I've often felt that the recruiting simulation in NCAA Football could be a salesmanship trainer at some kind of corporate retreat. Unlike the free agency or trading periods in other sports video games, you're not sending contract terms back and forth with the CPU. Money doesn't talk here, you do.
You have to understand a high schooler's priorities and sell to them. You have to respect the independence of their decisionmaking while chipping at what your competitors have told them. Sometimes you have to guarantee something completely beyond your control like, say, a national championship.
So, coach, what the hell are you gonna do when your starting tight end knocks on your door and tells you he's homesick?
That's one new wrinkle in a general overhaul of the "pitch system" in NCAA Football's Dynasty mode, whose recruiting mandate makes it the most intensive and interesting sports management simulation available on a console. Gone is the frustrating "roulette wheel" of past versions, where you'd simulate calling a player on the phone and having to discuss a random attribute of your program, whether it's a strength, a weakness, or even something the kid is interested.

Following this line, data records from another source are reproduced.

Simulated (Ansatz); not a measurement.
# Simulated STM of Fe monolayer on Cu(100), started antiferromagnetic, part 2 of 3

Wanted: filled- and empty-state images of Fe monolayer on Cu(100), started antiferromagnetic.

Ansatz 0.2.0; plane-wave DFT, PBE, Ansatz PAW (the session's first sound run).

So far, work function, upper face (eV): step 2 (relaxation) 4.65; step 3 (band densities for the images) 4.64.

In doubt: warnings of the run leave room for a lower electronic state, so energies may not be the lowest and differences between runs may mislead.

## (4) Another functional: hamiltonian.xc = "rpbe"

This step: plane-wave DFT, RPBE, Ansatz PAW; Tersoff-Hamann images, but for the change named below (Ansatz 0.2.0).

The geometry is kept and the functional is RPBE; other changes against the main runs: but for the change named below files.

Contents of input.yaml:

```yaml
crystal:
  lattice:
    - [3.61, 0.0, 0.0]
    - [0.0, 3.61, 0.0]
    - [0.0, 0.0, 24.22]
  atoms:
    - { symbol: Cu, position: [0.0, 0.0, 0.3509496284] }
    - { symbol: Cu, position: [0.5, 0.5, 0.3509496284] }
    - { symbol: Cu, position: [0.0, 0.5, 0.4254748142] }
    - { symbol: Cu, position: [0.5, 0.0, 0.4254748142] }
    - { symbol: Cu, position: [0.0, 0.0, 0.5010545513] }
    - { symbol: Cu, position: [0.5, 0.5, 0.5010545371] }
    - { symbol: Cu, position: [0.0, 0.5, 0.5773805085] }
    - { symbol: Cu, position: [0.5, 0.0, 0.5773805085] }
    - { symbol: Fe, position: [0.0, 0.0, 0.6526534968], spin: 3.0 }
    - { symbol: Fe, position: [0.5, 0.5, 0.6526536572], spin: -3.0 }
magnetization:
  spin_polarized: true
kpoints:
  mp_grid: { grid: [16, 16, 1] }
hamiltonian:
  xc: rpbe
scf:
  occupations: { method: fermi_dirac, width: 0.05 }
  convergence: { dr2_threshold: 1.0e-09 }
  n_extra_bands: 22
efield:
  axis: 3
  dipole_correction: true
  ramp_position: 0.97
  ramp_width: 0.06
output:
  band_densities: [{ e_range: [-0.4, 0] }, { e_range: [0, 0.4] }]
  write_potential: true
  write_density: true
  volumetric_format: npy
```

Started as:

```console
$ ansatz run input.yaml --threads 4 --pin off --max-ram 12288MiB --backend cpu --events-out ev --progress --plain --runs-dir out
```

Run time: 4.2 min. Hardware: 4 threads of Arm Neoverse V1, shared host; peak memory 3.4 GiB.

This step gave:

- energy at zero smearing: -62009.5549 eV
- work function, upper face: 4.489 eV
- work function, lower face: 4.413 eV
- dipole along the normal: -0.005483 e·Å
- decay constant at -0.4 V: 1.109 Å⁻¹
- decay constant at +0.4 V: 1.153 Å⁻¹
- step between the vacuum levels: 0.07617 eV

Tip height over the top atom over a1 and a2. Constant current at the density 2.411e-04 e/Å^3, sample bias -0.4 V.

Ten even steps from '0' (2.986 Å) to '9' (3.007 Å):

The wild cards will now be manifested in scouting high school players, who may not be as good as their ranking suggests, and in managing the needs of your current roster, who may be looking turning professional early, or transferring to a school nearer to mom and dad.
But the underlying structure has become more transparent and less subject to whim. In the past, attracting talent depended upon a number of selling points beyond your control—your campus lifestyle, television exposure and the prestige of your conference . These were all graded and set throughout your career, even if you altered a conference's makeup. They were a source of considerable outrage from offended alumni, who would take to EA Sports forums to complain about being rated a B- in academic prestige or championship contender status. And an unduly driving factor was the team's Bowl Championship Series ranking.
"This year, we created the means to influence those pitches to recruits," said Jordan Peterson, "and the game exposes those conditions to the users." For example, the "conference prestige" grade. Meant to measure a recruit's desire to play in an elite league like, say, the Atlantic Coast Conference, it will now adjust for the performance of that conference's teams that year. This means a coach can sell into a spike, so to speak, if he's coaching a team in an up-and-comer conference whose programs are gathering a lot of attention at the time.
The pros and cons your football program presents to a prospect will be more transparent, more customized to the recruit's needs, and more open to influence by how your team performs.
A team's playing style will also be the basis for a customized pitch to the prospect; for example, a team largely based on an option offense won't have as much appeal to a quarterbacking prospect strongly rated as a dropback passer. "Championship contender," perhaps the most immovable of the gradings, will now examine your school's roster for the next four years and judge whether it has the talent to make a run.
The "homesickness" example is in what happens when your players get restless after they have signed. The design team promises that one will be rare, and sensibly managed (if he can't be persuaded to stay, the player won't go to a rival in the same geographic area, or to another school just as far from his home state). But it and the need to convince talented players not to turn pro are aspects of actual program management, and ones EA Sports wanted to reflect here.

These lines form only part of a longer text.